Yes bird strike is a problem for turbines and buildings - Solutions are sought for both

Probably the anti EV crowd like 4WD in nesting areas , in pristine environments. Maybe not , but call me cynical . I don't see these people pushing a anti-pollution position. Just the same old same old -lithium mining bad - but fracking oil/gas near your towns water table is wonderful and anti-commie

Anyway floating means you have more opportunity to take it away from known flight paths , plus maybe some floating distractions in front
 
Seems like there is a lot of leverage on the base of the structure. Given the high amount of resistance and the involved I wonder how much wind it would take to fold it over.
 
The Norwegian CorPower wave machine is infinitely more desirable and has ZERO affect on the wildlife. I absolutely loathe wind turbines, and out to sea already endangered albatross etc will be further decimated.

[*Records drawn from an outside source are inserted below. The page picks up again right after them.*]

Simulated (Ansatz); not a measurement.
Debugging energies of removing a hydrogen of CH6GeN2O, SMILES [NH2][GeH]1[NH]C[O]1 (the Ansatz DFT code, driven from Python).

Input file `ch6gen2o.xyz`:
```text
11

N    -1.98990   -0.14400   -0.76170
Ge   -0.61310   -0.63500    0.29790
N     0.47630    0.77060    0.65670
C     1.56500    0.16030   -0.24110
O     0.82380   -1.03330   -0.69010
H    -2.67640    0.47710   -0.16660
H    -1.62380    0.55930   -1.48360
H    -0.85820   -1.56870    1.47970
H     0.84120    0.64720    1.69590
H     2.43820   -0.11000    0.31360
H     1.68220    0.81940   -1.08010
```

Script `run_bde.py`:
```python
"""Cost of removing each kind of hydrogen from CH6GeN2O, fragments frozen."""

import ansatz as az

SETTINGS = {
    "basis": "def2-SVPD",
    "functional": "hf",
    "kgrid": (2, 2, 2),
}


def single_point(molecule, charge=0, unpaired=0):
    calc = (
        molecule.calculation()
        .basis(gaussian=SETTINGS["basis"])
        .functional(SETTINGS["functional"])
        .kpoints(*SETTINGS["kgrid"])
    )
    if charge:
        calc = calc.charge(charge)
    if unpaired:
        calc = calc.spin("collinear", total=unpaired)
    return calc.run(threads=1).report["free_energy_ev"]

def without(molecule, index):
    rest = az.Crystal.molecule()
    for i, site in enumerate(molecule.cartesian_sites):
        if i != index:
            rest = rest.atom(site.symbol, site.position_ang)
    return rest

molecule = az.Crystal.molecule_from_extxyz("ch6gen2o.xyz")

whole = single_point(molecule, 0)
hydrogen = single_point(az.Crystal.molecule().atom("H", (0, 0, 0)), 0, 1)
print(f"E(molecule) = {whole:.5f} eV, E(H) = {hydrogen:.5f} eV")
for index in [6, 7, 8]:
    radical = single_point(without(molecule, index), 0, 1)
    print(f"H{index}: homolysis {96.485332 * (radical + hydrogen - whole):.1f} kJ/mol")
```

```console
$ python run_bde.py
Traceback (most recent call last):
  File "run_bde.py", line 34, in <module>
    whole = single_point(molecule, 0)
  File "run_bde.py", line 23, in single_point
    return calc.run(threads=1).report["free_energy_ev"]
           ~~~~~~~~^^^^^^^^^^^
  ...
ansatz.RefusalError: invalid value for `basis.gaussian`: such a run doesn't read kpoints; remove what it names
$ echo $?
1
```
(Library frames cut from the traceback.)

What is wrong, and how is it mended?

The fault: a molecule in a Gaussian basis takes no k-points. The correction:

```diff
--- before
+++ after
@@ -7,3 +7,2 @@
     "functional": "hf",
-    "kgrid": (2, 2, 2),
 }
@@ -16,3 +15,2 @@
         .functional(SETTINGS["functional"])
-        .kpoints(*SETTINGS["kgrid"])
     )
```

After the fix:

corpowerocean.com/wave-energy-technology/
 
Having one large wind turbine seems far more efficient to me than having 70 smaller ones. It would require less maintenance and require fewer materials. I suspect the efficiency would be a lot better too. The physical strain on a large sail structure like that would also be larger than a standard rotating turbine. It's good to see them experimenting though.
 
For those who can't read a full article before posting their ignorance:

"Heggheim said a large structure behind the turbines should be a visual indicator for birds and that there are opportunities to incorporate detection and deterrence systems on the structure."
For those who fail to think and blindly accept words fed to them, such a structure would need to match the dimensions of the turbine itself -- a thousand foot high and equally wide -- a structure larger than any building yet built. And floating too, no less.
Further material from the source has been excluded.